Yeah, but it's already opened by another application I am using (liveice).
> > he offending opens are in linux_sb_get_version() and
> > linux_sb_enable_speaker()
> > in src/arch/linux/dosext/sound/linux_sound.c.
> Note that linux_sb_get_version() closes
> /dev/dsp right after opening, so only
> the linux_sb_enable_speaker() really
> keeps it opened, so there must be no
> multiple openings in O_RDWR mode (at
> least not intended to be).
No, the problem isn't multiple openings by dosemu itself, it's that if something
is already recording on the system, dosemu sound _playback_ won't even work
since the device open will fail.
> > 5) I'm working on VCPI and "unreal-mode" support. Someday, it will
> > happen. :)
> Optimist:)
Yea, we'll see.
Thanks!
--
Ryan Underwood, <nemesis at icequake.net>, icq=10317253
^ permalink raw reply [flat|nested] 9+ messages in thread
* Re: various dosemu comments and hacks (sound, delays)
@ 2003-02-24 17:48 Stas Sergeev
2003-02-24 18:41 ` Ryan Underwood
0 siblings, 1 reply; 9+ messages in thread
From: Stas Sergeev @ 2003-02-24 17:48 UTC (permalink / raw)
To: linux-msdos
Hello.
Ryan Underwood wrote:
> be used as a smooth speed throttle. :) If you can come up with a
> better delay, be my guest.
Well, I've no idea about a
precision you need, but if
the precision of usleep()
and friends is not OK for you,
then the general thing to try
is to do a delays not on every
access, but, say, at each third
access etc. Dosemu already does
the like tricks for hogthreshold
so in general this is feasible.
>> What adlib engine are you using? The
>> one currently inside dosemu is not
>> intended to work at all.
> The patch that is provided on your homepage.

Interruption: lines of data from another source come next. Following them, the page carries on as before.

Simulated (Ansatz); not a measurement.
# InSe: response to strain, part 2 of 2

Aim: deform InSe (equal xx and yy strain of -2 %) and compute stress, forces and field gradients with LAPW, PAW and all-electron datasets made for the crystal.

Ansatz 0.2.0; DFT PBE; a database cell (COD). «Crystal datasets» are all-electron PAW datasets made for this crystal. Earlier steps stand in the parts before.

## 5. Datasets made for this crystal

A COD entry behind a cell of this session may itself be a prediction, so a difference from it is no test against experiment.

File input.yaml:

Ah, OK. Yes, it has problems, lots
of problems.
> It creates some noise that
> sounds vaguely like the intended output,
That varies from program to program.
For example in Wolf3D the sound it
produces is rather OK but in Dune it
is pretty bad.
The one disadvantage is that I have
to drop the already filled buffers
if the tone gen is suddenly reprogrammed,
which produces a distortion. There
might be other issues as well.
> but it causes an extreme slowdown
> in execution speed since the emulation code is implemented as extra
> procedure inserted within the main program,
Yes, this adlib engine is permanently
broken in a polling mode. The problem
is that we never know when some tone
gen will be reprogrammed so we don't
know how many data we can generate per
a polling cycle.
> the current patch seems to do with respect to the emulated opl), the program
> running on real hardware simply writes data to the I/O ports and continues
> execution while allowing the synth to process the data as a separate
> entity.
> Does that make sense?
Of course. Threading looks like the
only cure for adlib. Also the DMA can
benefit from threading, but DMA works
quite fine also in a polling mode
because at least the buffer size is
known (but I had to add a lot of
heuristics about a buffer sizes to get
it working acceptably in a polling mode
so it would be better to put it in a
separate thread as well).
The problem is that somehow dosemu
doesn't like pthreads. For example if
I link it with -lpthread, at one point
all the glibc functions starts to raise
SIGSEGV with no apparent reason. On
other machines it doesn't suck that bad
but breaks DPMI, on some machines it
works fine. This looks like a glibc-dependant
problem and we don't know the solution
(any glibc gurus around? :)
I've been recently exploring the power
of the Async IO and found it even more
effective than threading in some particular
cases
http://sourceforge.net/tracker/index.php?func=detail&aid=689297&group_id=49784&atid=457449
but for adlib it doesn't look like a
solution (if at all it can be applied
to /dev/dsp).
>> Surely you could find the card with
>> even buggier third-party drivers,
> Actually, probably not. :)
OK, their aureal_re project looks
promising, but it seems it advances
with a speed of a turtle.
>> will break recording (yeah, unlikely
>> is used under dosemu, but anyway).
> No problem, it can be tried to open O_RDWR first, and then O_WRONLY if
> the first returns fd=-1.
It is the problem however if it will
do that silently so that the user will
wonder why recording not always works.
With the appropriate error message that
looks acceptable.
> No, the problem isn't multiple openings by dosemu itself, it's that if something
> is already recording on the system, dosemu sound _playback_ won't even
> work since the device open will fail.
Yes I see. Most devices doesn't have
the ability of a multiple opening
even for output btw, so doing something
with sound and using a dosemu for playback
at the same time is a rare (but probably a
usefull) thing.
>> > 5) I'm working on VCPI and "unreal-mode" support. Someday, it will
>> > happen. :)
>> Optimist:)
> Yea, we'll see.
No, we'll not:(
See the EMUfailures.txt:1.1
^ permalink raw reply [flat|nested] 9+ messages in thread
* Re: various dosemu comments and hacks (sound, delays)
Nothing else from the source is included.